22 Her Honour said that she was satisfied of the matters mentioned in s 66(1) and s 66(2) of the Crimes (Sentencing Procedure) Act 1999 and imposed the sentences referred to above. The respondent was ordered to report to the Metropolitan Periodic Detention Centre on 16 June 2007 at 8:30am to commence serving his sentence.


      Grounds of appeal

23 The appellant claims that the sentences imposed were manifestly inadequate and failed to reflect the respondent’s objective criminality.
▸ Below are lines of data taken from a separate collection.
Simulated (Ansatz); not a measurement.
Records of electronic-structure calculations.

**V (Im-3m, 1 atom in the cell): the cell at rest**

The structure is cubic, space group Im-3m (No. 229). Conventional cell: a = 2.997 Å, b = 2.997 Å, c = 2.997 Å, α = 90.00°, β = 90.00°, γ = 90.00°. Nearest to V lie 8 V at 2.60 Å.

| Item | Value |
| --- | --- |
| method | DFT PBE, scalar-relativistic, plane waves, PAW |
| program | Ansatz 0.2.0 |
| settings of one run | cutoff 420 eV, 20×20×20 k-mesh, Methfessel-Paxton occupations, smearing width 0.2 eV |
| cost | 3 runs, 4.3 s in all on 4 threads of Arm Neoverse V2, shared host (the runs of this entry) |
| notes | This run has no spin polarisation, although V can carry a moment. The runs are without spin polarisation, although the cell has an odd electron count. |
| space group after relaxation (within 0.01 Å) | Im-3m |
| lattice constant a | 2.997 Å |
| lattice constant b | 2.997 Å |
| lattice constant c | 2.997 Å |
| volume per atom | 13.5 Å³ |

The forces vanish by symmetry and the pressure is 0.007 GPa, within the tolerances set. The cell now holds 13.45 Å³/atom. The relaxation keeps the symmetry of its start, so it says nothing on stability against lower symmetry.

24 The appellant made a number of complaints in relation to the way in which her Honour approached the sentencing process some of which overlap, and which are claimed to be indicia of a failure by her Honour in sentencing the respondent in respect of the aggravated assault contrary to s 154C(2) of the Crimes Act 1900, to have regard to the prescribed standard non-parole period as a reference point or a guidepost.

25 It was submitted that her Honour fell into error in finding that the offence was towards the bottom end of the range of objective seriousness (ROS 4-5). In R v Barker; R v Gibson [2006] NSWCCA 20 Howie J, with whom Basten JA and Hall J agreed, referred non-exhaustively to factors relevant for consideration in the assessment of objective seriousness of an offence as follows:

          63 It seems to me that for an aggravated offence involving the offender being in company the following factors may be relevant to an assessment of the objective seriousness of the offence: whether the offence was planned; the number of persons involved in committing the offence and their conduct; the type of threats made; the degree of violence displayed; the number of persons in the vehicle at the time of the offence; the degree of fear instilled in the victim; the period over which the vehicle is used; damage to the vehicle (if not giving rise to a separate charge); the place and time the offence is committed (for example whether at night or in an isolated area); the special vulnerability of the victim; and the motive for the commission of the offence. The list is not intended to be exhaustive. Although counsel referred to the value of the vehicle, I doubt that is a relevant consideration where there is no intention to permanently deprive the owner of the vehicle.

26 Although her Honour did not expressly refer to this passage in Barker & Gibson, it is accepted that in sentencing the respondent her Honour had regard to these factors (ROS 4-5). The appellant submitted that although her Honour concluded that the taxi driver was vulnerable such finding was not reflected in her Honour’s conclusion that the offence was towards the bottom of the range of objective seriousness. It was submitted that this feature aggravated the offence so that it would be in the mid-range of objective seriousness.

27 The vulnerability of taxi drivers is a significant concern not only for taxi drivers and their families, but also for the general community. They provide what has become an essential service to the public and their protection from the consequences of criminal behaviour is a significant factor to be considered in the sentencing process particularly with a view to deterrence from and denunciation of such behaviour: s 3A Crimes (Sentencing Procedure) Act 1999. However the fact of vulnerability, simpliciter, does not mean that any offence involving a taxi driver is to be categorised in the middle of the range of objective seriousness. It will depend on all the circumstances of the case.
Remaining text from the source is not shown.